Pit bull attack stories are getting to be as ritualized as kabuki theatre. First, there’s the awful headline, (“Child mauled!”), the dog’s owner is dismayed, ("We just can’t imagine why Fluffy did this.”), neighbors complain, (“Everybody knew that dog was gonna hurt somebody someday.”), elected officials call for “breed specific dog bans,” kennel clubs fire up their base and protest. Then the whole thing disappears from the news and nothing is done until the next headline.
Pit bull attack stories are also written in such a way that only slowly, over days, does the context emerge and invariably it turns out that it was the owner, not the dog, who was guilty of Walking While Stupid.
The latest fatal attack of a 12year-old in San Francisco was typical, but with one interesting wrinkle. This time Mummy Dearest has been charged with child endangerment because the evidence was clear that she knew in advance that the two family pit bulls were, uh, problematic. That’s why she shut her son in the cellar with orders that he stay locked in there while she ran errands. And why did this woman know that her dogs were, uh, trouble? Here’s how the SFGate.com story put it: “She said she had been worried about the family’s male dog, Rex, because he had been acting possessively towards the other pit bull, Ella, who was in heat.”

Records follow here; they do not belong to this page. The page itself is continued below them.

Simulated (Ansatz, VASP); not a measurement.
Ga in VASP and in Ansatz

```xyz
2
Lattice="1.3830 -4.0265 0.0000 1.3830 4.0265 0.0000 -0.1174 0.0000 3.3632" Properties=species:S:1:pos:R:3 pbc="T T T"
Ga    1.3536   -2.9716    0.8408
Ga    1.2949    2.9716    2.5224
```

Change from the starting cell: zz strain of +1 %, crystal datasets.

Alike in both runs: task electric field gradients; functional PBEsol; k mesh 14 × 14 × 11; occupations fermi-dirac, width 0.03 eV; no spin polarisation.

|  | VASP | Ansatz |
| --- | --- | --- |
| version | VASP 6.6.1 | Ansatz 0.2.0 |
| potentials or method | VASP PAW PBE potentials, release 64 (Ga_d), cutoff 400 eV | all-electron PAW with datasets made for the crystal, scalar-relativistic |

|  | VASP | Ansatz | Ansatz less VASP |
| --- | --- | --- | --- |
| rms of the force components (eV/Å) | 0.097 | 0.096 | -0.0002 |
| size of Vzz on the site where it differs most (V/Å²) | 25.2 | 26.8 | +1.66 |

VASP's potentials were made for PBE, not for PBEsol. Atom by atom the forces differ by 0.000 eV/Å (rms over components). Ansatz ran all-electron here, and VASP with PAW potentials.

Gee, do you think? Then Mummy noted that it was her son’s “time to go. When you’re born, you’re destined to go, and this was his time.”
It is a matter of supreme irony in this case that it’s highly probable that the four-legged pit bull, Ella, who will undoubtedly be destroyed, would have been a better mommy for her puppies than this two-legged version was for her offspring.
While the woman in this case is out of the running for the Mother of The Year Award, the attack is so typical of such cases: Clueless owners, at-risk (or dead) kids and/or neighbors, dead dogs, outraged government officials, legislation that either goes nowhere or hits the wrong target so that nothing gets done until the next outrage.
And it’s the “getting something done” part that is so difficult because, as a society, we demand the freedom to do what we want, when we want it, and are outraged whenever a government agency dares to step in to tell us what to do with our private property (and dogs are considered property); we demand our right to abuse animals however we see fit and woe betide anyone who meddles in our abuse; we refuse to pay sufficient taxes to finance comprehensive animal welfare programs (low cost spay/neuter, humane education, high-rate adoption programs, community outreach, sufficient and effective enforcement of laws now on the books, etc.) but have no problem paying extra to clean up the messes our indifferent attitude costs us; our constitution guarantees we are all innocent until after mauled bodies and/or abused and dead dogs are found lying around; and finally, we haven’t been able to figure out how to legislate against people Walking While Stupid.
A quick visit to our various county dog shelters will give you an idea of how much dog-stupidity is out there: He peed on the rug so I dumped him back at the pound. The dog’s out in the back yard all day and night and his barking is driving me crazy. My dog’s name is “Killer,” and I don’t believe in neutering dogs. He only bit that other dog a few times. Look, he’s growling at me. Isn’t that cute? We wanted the children to witness “the miracle of birth” so we let Missy have a litter of puppies. Want one?
Well, you get the drift. And so it goes, our Dog Mauling, Vicious Dog Headline Kabuki Theatre of the Absurd continues on. San Francisco Mayor Gavin Newsom is seeking to have the city “stiffen fines for not licensing dogs, ban ‘backyard breeding’ operations and require owners of certain breeds to obtain liability insurance.” And require that pit bulls be spayed or neutered.
Good luck to him. In too many cases, it’s the owners who should be spayed or neutered, but that’ll never happen. So for The Walking While Stupid Crowd, it’ll be business as usual – more dead kids, more dead dogs, and How much is that doggie in the window, anyway?